Originally Posted by jmenges
What do you make of Anne Graham's check that she made out to Martin Earl for £25 to pay for the diary being dated 18 May 1992 and that the auctioneers have denied that they conduct their sales like Barnett says and failed to locate a Lot number or description of an item such as Barnett claims he bought?
To answer your questions:
1. There is no doubt (as relayed in 'Inside Story', p. 237) that the 1891 diary was sent to Mike Barrett by Martin E. Earl on 26 March 1992. It would, no doubt, have included an invoice for payment, presumably to be paid within 30 days. The invoice was not paid by the end of April and so I assume a chasing letter was sent which resulted in Anne Graham paying by cheque on 18 May 1992.

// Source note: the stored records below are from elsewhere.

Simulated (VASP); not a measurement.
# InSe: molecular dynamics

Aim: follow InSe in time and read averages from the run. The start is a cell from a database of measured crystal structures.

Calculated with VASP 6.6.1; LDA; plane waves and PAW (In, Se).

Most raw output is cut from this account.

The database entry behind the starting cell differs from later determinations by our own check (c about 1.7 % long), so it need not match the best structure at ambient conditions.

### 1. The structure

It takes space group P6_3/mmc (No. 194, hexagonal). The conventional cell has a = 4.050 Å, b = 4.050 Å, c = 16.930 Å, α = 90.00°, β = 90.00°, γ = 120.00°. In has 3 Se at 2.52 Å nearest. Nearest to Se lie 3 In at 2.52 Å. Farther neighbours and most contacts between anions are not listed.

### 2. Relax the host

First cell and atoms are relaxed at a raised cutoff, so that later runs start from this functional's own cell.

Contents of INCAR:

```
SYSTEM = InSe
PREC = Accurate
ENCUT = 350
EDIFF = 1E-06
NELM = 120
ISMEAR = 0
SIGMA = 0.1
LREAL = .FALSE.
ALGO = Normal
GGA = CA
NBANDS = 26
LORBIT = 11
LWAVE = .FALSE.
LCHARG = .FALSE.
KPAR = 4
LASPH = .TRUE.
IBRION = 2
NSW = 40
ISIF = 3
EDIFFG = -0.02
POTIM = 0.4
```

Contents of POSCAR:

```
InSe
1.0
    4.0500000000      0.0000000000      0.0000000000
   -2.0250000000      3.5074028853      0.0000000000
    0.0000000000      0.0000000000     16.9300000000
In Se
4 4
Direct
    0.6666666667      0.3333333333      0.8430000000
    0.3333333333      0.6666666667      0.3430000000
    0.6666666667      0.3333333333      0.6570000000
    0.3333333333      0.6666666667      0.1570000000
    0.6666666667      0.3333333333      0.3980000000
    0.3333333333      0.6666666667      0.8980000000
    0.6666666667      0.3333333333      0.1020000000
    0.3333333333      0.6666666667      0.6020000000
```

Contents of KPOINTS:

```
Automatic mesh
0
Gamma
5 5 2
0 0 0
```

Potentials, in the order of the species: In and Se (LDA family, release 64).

2. It is true that Kevin Whay, a director of Outhwaite & Litherland, has said of Barrett's account of purchasing the Victorian scrapbook in an O&L auction that, "we do not have never conducted our sales in the manner in which he describes
". Unfortunately he did not explain what the problem with Barrett's account was. In his affidavit, Barrett says that after his winning bid, "I was given a ticket on which was marked the item number and the price I had bid. I then had to hand this ticket over to the Office and I paid £50. The ticket was stamped.....I then returned to the Auction Room with my stamped ticket and handed it over to an assistant, a young man, who gave me the Lot I had purchased."
On this forum back in August, a poster, who was an antique dealer based in the north of England during the 1990s, and who said the method employed by the auction houses he attended during that time was nearly identical, confirmed that if you replace the word "ticket" with "receipt" in Barrett's affidavit then Barrett's account would be generally consistent with how auction houses worked at that time. So it is possible that Kevin Whay was misled by a poor choice of word by Mike Barrett.
3. Kevin Whay also stated that a search of O&L's records was carried out "on both sides of the alleged sale date"
and found that "no such description or lot number corresponding with Barrett's statement exists
". The problem here is that in his affidavit Barrett identified the sale date as being in January or February 1990. So that means that the search of O&L's records would have been carried out on either side of Jan/Feb 1990. Which naturally suggests that the records of the O&L auction carried out on 31 March 1992 would not have been searched.